Skip to content

ComputerScience #Speech #Emotion

This note is sourced mainly from @triantafyllopoulosOverviewAffectiveSpeech2023.

Emotional Speech Synthesis is the process of generating utterances that are comprehensive and have emotional content. Text-to-Speech Synthesis (TTS) can be regarded as a sub-problem of ESS. TTS is the foundation that allows us to generate comprehensive speech, while ESS extends it by an emotional depth. Due to the fast progress in TTS, ESS is often based on TTS more as an afterthought. Commonly, its TTS utterances augmented with emotional content by Emotional Voice Conversion (EVC). ^8180db

Emotion

Emotion#^05471c

In the context of ASS, its often defined in one of two ways:

  • Discrete theories: Emotions are treated as discrete categories. Typical example: Ekman's Big Six.
  • Dimensional theories: Emotions are seen as having several dimensions, like arousal, valence and dominance. Typical Example: Russell's Circumplex Model. Discrete theories have been predominant in DL-based ASS, but struggle to capture the subtleties in human the utterances in human emotion. @zhouEmotionalVoiceConversion2022

History

ESS went through a similar history as Text-to-Speech Synthesis (TTS)#History. Early approaches used rule-based approaches ([[Formant Synthesis]]) to modulate the acoustic correlates of emotion, primarily the pitch and timing of speech. The parameters of those were determined by experts. Later, more data-driven approaches emerged, where parameters were sourced as ranges from source data.

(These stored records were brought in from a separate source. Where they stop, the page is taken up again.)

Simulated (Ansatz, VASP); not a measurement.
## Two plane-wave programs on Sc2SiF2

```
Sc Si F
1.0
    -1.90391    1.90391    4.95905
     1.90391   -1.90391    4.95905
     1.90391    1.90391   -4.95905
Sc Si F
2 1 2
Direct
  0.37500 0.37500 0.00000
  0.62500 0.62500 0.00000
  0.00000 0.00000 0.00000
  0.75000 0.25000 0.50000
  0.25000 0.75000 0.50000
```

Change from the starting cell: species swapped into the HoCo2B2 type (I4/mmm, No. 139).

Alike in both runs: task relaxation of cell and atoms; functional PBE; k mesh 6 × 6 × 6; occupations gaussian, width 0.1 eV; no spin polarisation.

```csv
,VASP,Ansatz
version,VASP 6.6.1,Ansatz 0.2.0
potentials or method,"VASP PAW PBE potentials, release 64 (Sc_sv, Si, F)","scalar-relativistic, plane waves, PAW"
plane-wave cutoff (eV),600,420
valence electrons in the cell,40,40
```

Those early approaches were later replaced by [[Concatenative Speech Synthesis]], where pre-recorded utterances were concatenated into actual speech. Compared to the normal concatenative TTS approaches, in this case, the pre-recorded utterances also contained emotional variations. And just like normal concatenative TTS, it suffered from limited data availability and discontinuities.

Finally, ESS moved to [[Statistical Parametric Speech Synthesis (SPSS)]] and its extension into the domain of deep learning.

Deep Learning Approaches

Researches are adapting DL approaches from TTS for ESS purposes. They have to adapt them to inject emotion without Entanglement of Latent Features. Especially advances in seq2seq models have simplified dealing with the different duration that the target speech could have compared to the source signal. For ESS, those models mostly consist of multiple encoders, so that latent features like speaker, emotion and content are not entangled (see #Deep Learning Approaches#Disentanglement methods). They often are using a Variational Autoencoder style, where the latent feature is Gaussian distributed.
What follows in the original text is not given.